Kingsman:
The Secret Service is a fan boy’s wish list of a homage to the
Roger Moore Bond films. That’s the great thing about director Matthew Vaughn’s
latest (Kick Ass, X-Men: First Class, Layer Cake), but is also its biggest problem.
Eggsy (Taron Egerton) is a young man with plenty of
talent and potential, but is stuck in a rut, stealing cars for fun, spending
what money he has down the local boozer, and forced to put up with his thuggish
stepdad’s constant putdowns. After a run-in with the police, Eggsy is recruited
by Harry Hart (Colin Firth) to join international spy agency Kingsman, where
not only must he prove himself during training, he also has to survive it.
The performances in Kingsman
are all solid. Colin Firth steals the show as Harry Hart. He’s suave, delivers a
droll one-liner at a moment’s notice, and he’s deadly; the man can literally
kick ass. While a couple of set-pieces have clearly been tinkered by CGI, Firth
does the majority of his own fights. Firth, who rose to fame as Mr Darcy in the
BBC’s Pride and Prejudice, is just as
convincing and lethal as Daniel Craig’s Bond or Matt Damon’s Bourne. Samuel L
Jackson hams it up as the film’s megalomaniac villain, having plenty of fun
with his scenes. Valentine is text book Bond villain (including a secret
underground lair), but at least Jackson gives plenty of charisma and laughs. Mark
Strong gets something to do for once as Merlin, Kingsman’s answer to Q; not
just standing in a lab creating lethal new toys, Strong gets in on the action
as well. Sophie Cookson, as fellow recruit Roxy, gets a female supporting role
where she’s not just eye candy, she’s got the brains and able to knock someone
out just as well as the boys, the only problem is the film’s climax, where
Cookson is literally moved out the way (Earth’s upper atmosphere – you can’t
get further away!) so that Egerton can take the glory.
As for Egerton, you can’t argue that he’s got the personality
to hold the film together, it’s just a shame that Eggsy has been written as a
massive Daily Mail stereotype: baseball cap, hoodie, trainers, lives in a dingy
London flat with his cockney tart mum (Eastenders’

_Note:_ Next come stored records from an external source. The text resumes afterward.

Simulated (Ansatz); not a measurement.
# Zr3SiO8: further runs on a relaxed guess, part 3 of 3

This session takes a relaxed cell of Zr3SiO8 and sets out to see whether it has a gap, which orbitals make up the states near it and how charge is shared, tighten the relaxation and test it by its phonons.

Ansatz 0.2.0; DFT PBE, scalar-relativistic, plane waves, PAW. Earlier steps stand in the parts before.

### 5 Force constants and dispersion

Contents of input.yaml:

Samantha Womack), and steals things because he’s bored, Eggsy is Britain’s
middle class view of working class youth. Young people in this country are more
complicated than that and Matthew Vaughn and Jane Goldman (admittedly adapting
Mark Millar and Dave Gibbons’ graphic novel) took the easy way out when they
came up with Eggsy.
As you would expect from the director of Kick Ass, Kingsman’s violence is over-the-top splatter. Some critics have
described the gore as stomach-turning, but its larger-than-life, realism be
damned gore, much like Tarantino’s Kill
Bill instead of the projectile vomit inducing antics of Eli Roth’s Hostel. Kingsman’s stand out scene is what appears to be one solid take as
Firth wipes out the congregation of a racist, homophobic – everything ending in
‘ist’ or ‘ic’ – church, easily rivalling the ballet style choreography of
Gareth Evans’ Raid films.
Vaughn gives us a faithful recreation of the larger than
life spy films that were the norm before The
Bourne Identity and Casino Royale
ruined the party, whilst also coming up with a few of its own ideas (the
world’s population massacring each other to the soundtrack of KC and the
Sunshine Band’s Give It Up). The trouble is, because Kingsman rigidly sticks to the formula we all know and love, there
are no surprises, and even the script’s shock twists were done before in Bond
films from years back. You have the gadgets, cars, girls, double-crossings, the
henchwoman with razor sharp blades for legs, explosions, innuendos - everything you could want from a trip down memory
lane, and Kingsman is a hell of a lot
of fun, but it doesn’t have quite enough that’s new or never-saw-that-coming to
make it something you definitely need to go and watch.